Every big decision begins with a series of questions designed to help people make the best choice they can. Entering into divorce brings many personal questions, usually surrounding how the marriage came to this end or which assets one wants to secure. At such an emotional time, it is easy for California residents to forget to consider other equally important questions, such as how to select the attorney who will represent them during the proceedings.
Choosing an attorney is something about which one may have to make a fairly rapid decision, especially if there is acrimony or disagreement between the spouses. Consequently, it’s a good idea to draw up a list of questions that may help one to make a good choice. It may seem indelicate to talk about money, but it makes good sense in these situations. Costs may be calculated in a variety of ways, and may also be affected by the circumstances of the divorce, so getting an idea of the fees likely to be incurred will help one plan accordingly.

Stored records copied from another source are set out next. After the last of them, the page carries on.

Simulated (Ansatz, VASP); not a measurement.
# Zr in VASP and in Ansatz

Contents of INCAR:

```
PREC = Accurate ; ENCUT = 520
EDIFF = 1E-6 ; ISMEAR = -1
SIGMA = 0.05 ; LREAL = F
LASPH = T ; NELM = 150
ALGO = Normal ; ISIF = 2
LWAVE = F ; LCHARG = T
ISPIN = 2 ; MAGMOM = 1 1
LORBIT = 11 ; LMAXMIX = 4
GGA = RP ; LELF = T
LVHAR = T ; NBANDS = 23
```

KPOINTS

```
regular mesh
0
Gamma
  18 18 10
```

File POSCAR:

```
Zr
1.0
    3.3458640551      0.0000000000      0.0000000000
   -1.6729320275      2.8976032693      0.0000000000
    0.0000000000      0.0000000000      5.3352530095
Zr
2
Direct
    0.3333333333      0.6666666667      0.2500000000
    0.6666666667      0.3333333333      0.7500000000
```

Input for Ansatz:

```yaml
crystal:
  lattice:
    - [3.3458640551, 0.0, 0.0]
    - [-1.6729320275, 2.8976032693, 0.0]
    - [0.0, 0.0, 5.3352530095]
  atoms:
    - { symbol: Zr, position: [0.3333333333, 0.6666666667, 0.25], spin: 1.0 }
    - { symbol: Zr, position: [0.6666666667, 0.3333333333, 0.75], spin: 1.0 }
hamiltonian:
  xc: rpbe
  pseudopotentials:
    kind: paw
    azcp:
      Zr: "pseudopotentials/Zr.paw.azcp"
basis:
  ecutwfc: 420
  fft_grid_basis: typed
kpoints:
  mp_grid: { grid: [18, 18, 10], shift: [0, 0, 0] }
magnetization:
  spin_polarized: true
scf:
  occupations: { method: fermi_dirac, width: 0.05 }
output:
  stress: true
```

Attorneys make many contacts within their professions, so there may be a good chance that whoever is hired will have some knowledge of the attorney representing the estranged spouse. Sometimes, this can be of help in making things progress more smoothly, particularly when the attorneys have good communication. If other members of the legal team are likely to work alongside the attorney, then getting acquainted with those individuals will also provide an additional point of contact if the attorney is out of the office.
California residents who live in more rural areas may not necessarily have easy access to attorneys who focus on handling divorce proceedings; however, this does not necessarily mean that it will create a problem. Since every case differs in circumstance, it is important to feel confident in the advice and guidance one receives. Finding an attorney that one can connect with and trust may help to make the process less stressful.